‘Mr. Big’ conviction upheld in sex murder

TORONTO — The first-degree murder conviction handed to a man who beat, strangled and mutilated a young woman before dumping her near-naked body on a trail 11 years ago was upheld Monday.

In its ruling, the Ontario Court of Appeal rejected arguments from Roy Niemi that his trial judge had made errors related to the “Mr. Big” sting that snared him, and that he did not sexually assault the victim because she was already dead when sexual activity occurred.

A jury convicted Niemi, of Orillia, Ont., in January 2013 in the death of Alyssa Watson, 20. A woman walking her dog along an unused railway line in the city in August 2006 discovered the remains.

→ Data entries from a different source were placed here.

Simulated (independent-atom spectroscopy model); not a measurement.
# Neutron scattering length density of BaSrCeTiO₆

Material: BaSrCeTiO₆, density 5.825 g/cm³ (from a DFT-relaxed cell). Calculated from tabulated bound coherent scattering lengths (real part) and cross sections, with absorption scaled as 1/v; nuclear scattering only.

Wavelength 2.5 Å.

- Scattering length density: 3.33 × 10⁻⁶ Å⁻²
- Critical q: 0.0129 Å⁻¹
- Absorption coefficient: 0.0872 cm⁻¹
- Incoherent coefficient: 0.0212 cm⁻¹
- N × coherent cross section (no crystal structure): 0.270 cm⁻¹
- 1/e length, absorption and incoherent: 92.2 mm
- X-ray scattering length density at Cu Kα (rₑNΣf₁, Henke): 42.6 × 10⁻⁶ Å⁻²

While Niemi was the last person to have seen Watson alive, according to court records, the critical evidence against him came from a Mr. Big operation in which undercover officers pretending to be criminals gained his confidence and pumped him for information on the killing.

On appeal, Niemi argued Superior Court Justice Cary Boswell should not have allowed the jury to hear that evidence but the higher court disagreed. Boswell would have been right to allow the confessions from the sting even under stricter Mr. Big rules put in place after the conviction, especially given that the suspect was not vulnerable and the undercover officers did nothing wrong.

The Appeal Court also said the evidentiary value of his confessions overwhelmed the risk of prejudice to him.

“His statements to Mr. Big operatives contain a raft of unpublicized and impressive detail, stamping them as reliable in spite of the non-coercive inducements that were used to encourage Mr. Niemi to admit the crime,” the Appeal Court said. “Those statements were hauntingly accurate regarding unpublicized details surrounding the killing.”

Court records show Niemi and Watson met the evening before her body was found, making him immediately a prime suspect. However, police had difficulty tying him to the crime. They set up a Mr. Big operation in which an undercover officer befriended Niemi but he failed to confess to the killing and the sting was abandoned.

A year later, however, investigators tried again. This time, two purported gangsters played the Mr. Big role. In late 2008, Niemi, whose money situation had worsened after losing his babysitting job, made a series of incriminating statements.

Among other things, he told the undercover officers he had hit Watson on the head with a whisky bottle, then used her purse strap to strangle her. He also said someone had paid him $10,000 to kill her because she had stolen cocaine.

Niemi did deny the killing was sexually driven — the basis for the first-degree murder conviction — saying he only removed Watson’s clothes and slashed her breast after he had killed her as a way to mislead police.

Because she was already dead, he argued, he could not have sexually assaulted her. However, the Appeal Court dismissed Niemi’s argument on that score.

It would be difficult to accept the notion that an attacker who uses force to render a victim compliant could escape a first-degree murder conviction because the person died before a sexual assault could took place, the court said.

“There was ample evidence to permit a jury to infer that the entire attack was sexually motivated or sexual in nature, making the killing first degree murder,” the Appeal Court ruled.